Tuesday, 27 December 2016

Devouring Stephen King: Duma Key

"Give me a choice and I'll take A Midsummer Night's Dream over Hamlet every time. any fool with steady hands and a working set of lungs can build up a house of cards and then blow it down, but it takes a genius to make people laugh."

Ohhhh dear. It has been such a significant amount of time since I read Duma Key that I can't remember anything about it which is worth talking about. Does this mean there wasn't anything worth talking about? Maybe so, but let's not jump to such conclusions just because we've all read The Tommyknockers. 

Ok, let's see. Duma Key was pretty weird, but a fairly decent read. I started it not long after I had my operation and still had a shit-ton of anaesthetic in my body, so clearly I needed something light and gentle to read, and to be honest this book kind of provided that. It's not a stressful King book to read with loads of shocks and little horrors, but more of a slow burner, that constantly hints at there being something vaguely wrong with the situation, and builds to a dramatic, and actually pretty traumatic conclusion. And ok, yeah, as I'm remembering it, I'm realising that I totally liked this book, I can hide it no longer!

Let's try and do some story, maybe. Let's see, the main character is... some guy, who is super rich but also troubled because he was just horribly injured at work and has lost an arm. This becomes vaguely important later, I think, so keep it in mind. He also has brain injuries which mean that sometimes he can't find the right words, and that he is filled with unbearable rage that leads his wife to leave him (nice lady), and after his near death experience he decides that the thing to do is go away to Florida to rest and recuperate. And, as it turns out, to paint.

The good stuff in this book really, I think, comes with the transformative power of art. It's true that in this book, there is a lot of supernatural stuff tied up with the paintings (paintings that make you murder! The whole island is cursed or haunted or something!) but there is also the part where art heals the main character who probably once had a name, both in a physical and mental sense. Even though his zoning out is part of a larger plan of, like, island spirits (or something), it's still the same kind of feeling that comes with all kinds of creation, and, for reals, art heals.

That's not really the resounding message to take away from this book (that one would be, 'art kills!') but it's apparently what I took from it anyway.

So. Yes. Duma Key was essentially not terrible, which is a really good thing for a Stephen King. It's not my absolute most favourite, nor is it my absolute most least favourite, but I enjoyed the ride and would not be mad if someone made me read it again. Onwards!
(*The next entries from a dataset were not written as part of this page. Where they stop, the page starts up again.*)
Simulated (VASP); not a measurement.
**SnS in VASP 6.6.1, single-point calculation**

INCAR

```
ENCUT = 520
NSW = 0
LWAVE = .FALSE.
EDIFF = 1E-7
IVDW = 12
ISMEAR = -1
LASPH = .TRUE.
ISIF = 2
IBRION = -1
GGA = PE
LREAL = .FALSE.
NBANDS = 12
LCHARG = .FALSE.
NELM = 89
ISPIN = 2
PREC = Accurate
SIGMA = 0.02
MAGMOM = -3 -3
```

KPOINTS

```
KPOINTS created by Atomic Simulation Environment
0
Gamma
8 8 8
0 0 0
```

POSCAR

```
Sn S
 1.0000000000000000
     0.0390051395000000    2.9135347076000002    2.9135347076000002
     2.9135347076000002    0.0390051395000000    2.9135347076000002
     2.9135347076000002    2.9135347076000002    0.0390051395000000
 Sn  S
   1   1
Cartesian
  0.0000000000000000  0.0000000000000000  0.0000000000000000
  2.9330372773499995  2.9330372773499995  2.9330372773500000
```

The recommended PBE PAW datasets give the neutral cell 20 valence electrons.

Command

  1. Good to know it's not terrible as I've got it on my TBR, despite me knowing very little about it. I really like most of the Stephen King I've read, but then there are others that are solidly "Meh." And then there's Dreamcatcher. I'm glad you enjoyed it (or at least found it "not terrible") and hope I will too whenever I get around to reading it.

  2. I very much enjoyed this review. I feel like you're sitting there describing it to me over drinks or something instead of you writing/me reading.